Ann Arbor resident: Collision at pedestrian crosswalk 'could have been tragic'
The case against Ann Arbor's new pedestrian safety ordinance is building as drivers say they've experienced rear-end collisions at crosswalks where motorists stopped for pedestrians.
Carolyn Haack, who lives on Ann Arbor's northeast side, said the law is poorly thought-out, especially when it comes to crosswalks along the busy, five-lane Plymouth Road.
Haack said her point was underscored on Friday when she was involved in a three-car crash in which she was slammed into from behind and propelled into the SUV in front of her at about 4:15 p.m.
She said the SUV had stopped in front of her for a pedestrian waiting to cross Plymouth Road at a crosswalk between Murfin and Bishop.
"The force of the hit was enough for my Fiesta to move the SUV at least six feet through the crosswalk," Haack wrote to AnnArbor.com in an e-mail. "Thankfully, the pedestrian who was waiting to cross made the wise decision to not take the opportunity to begin crossing. Had he been in the crosswalk, the outcome of this accident could have been tragic."
Photo courtesy of Carolyn Haack,
"And I, along with everyone involved, was traumatized," she said. "And according to the pedestrian, this is the second accident at this site in the past two weeks."
Another resident relayed photos via e-mail of an accident that occurred at a crosswalk on Plymouth Road at about 4 p.m. Monday. The photos show damage to multiple vehicles.

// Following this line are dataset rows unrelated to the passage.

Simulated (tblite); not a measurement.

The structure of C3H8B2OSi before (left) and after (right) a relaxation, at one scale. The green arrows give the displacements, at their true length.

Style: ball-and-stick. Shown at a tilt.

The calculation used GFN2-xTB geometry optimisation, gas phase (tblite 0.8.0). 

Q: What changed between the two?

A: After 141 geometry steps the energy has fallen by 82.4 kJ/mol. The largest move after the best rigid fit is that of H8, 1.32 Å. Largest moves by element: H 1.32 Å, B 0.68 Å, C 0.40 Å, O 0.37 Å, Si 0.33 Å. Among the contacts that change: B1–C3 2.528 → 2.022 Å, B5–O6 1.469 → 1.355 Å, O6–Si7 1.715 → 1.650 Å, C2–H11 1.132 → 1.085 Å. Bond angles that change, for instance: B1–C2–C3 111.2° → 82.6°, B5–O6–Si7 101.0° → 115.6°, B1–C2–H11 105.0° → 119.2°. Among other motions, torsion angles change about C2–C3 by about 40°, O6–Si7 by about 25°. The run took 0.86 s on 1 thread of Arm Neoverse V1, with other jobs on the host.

"All of the drivers I talked to live in Ann Arbor," the resident wrote. "I asked the drivers if the accident was because of a pedestrian in the crosswalk. The response was yes."
AnnArbor.com also has received reports of at least two other accidents that have happened at crosswalks because of motorists stopped for pedestrians.
Under state law, motorists are required to stop for pedestrians within crosswalks. The city's ordinance goes one step further to make it the obligation of motorists to yield to pedestrians approaching crosswalks — even if the pedestrian hasn't yet entered the crosswalk.
The penalty for not stopping is a $100 fine and two points on a driver's license. The Ann Arbor Police Department began enforcing the ordinance in September, but several council members now agree the law is confusing as written and many drivers have been slow to catch on.
Mayor John Hieftje brought forward a resolution unanimously approved by the City Council last week to closely examine possible pedestrian safety improvement options for crosswalks throughout the city, including on Plymouth Road. Staff is scheduled to report back on Dec. 12.
Council Member Sabra Briere, one of a number of council members rethinking the ordinance, provided AnnArbor.com with a police report of another rear-end accident that happened on Plymouth on Sept. 30 during the second week of enforcement of the new law.
Briere said she recently asked the Ann Arbor Police Department for any reports of accidents at or near crosswalks that were connected with pedestrians crossing and that was the only report returned. She said she's heard there also have been a number of near misses.
The report tells the story of another rear-end collision that happened after multiple vehicles stopped for pedestrians at a crosswalk along Plymouth east of Traverwood. The driver of one of the cars slammed on his brakes but couldn't stop in time to avoid a crash.
The report indicates it was 6:52 p.m. and it was raining out and road conditions were wet. Both drivers had young passengers.
AnnArbor.com is awaiting a response from the city to an Oct. 13 Freedom of Information Act request that sought other police reports related to potential accidents near crosswalks.
After last Friday's accident, Haack said her husband went down to Brewer's Towing and took photos of her wrecked Ford Fiesta. The rear bumper had to be torn off to move the car, she said, and it was left sitting on top of the crumpled hood.
"He made the comment that he wished he had had the composure to get photos of the scene of the accident when he drove up to collect me," she said. "However, he was overwhelmed by seeing not only my car smashed in the front and the back, the two other cars that were smashed, but also the fire truck, the police car, the ambulance, and the congregation of about 10 bystanders. Needless to say, he made it a priority to make sure I was OK."
Haack said she fully supports making it safer for pedestrians and bicyclists — of which she is both — but she fears the Ann Arbor City Council is trying to make serious traffic control changes "on the cheap" and without proper signs and signals. She believes pedestrian-activated crossing signals, known as HAWK signals, would be a better solution on Plymouth Road.
By not indicating to all drivers that a sudden change in traffic flow is occurring, Haack fears there are going to be more accidents, possibly some fatal.
"I can't believe that those that sanctimoniously support this ordinance without serious changes are willing to see this as acceptable collateral damage," Haack said, referring to comments by city officials that increased risk for accidents is expected during the learning curve.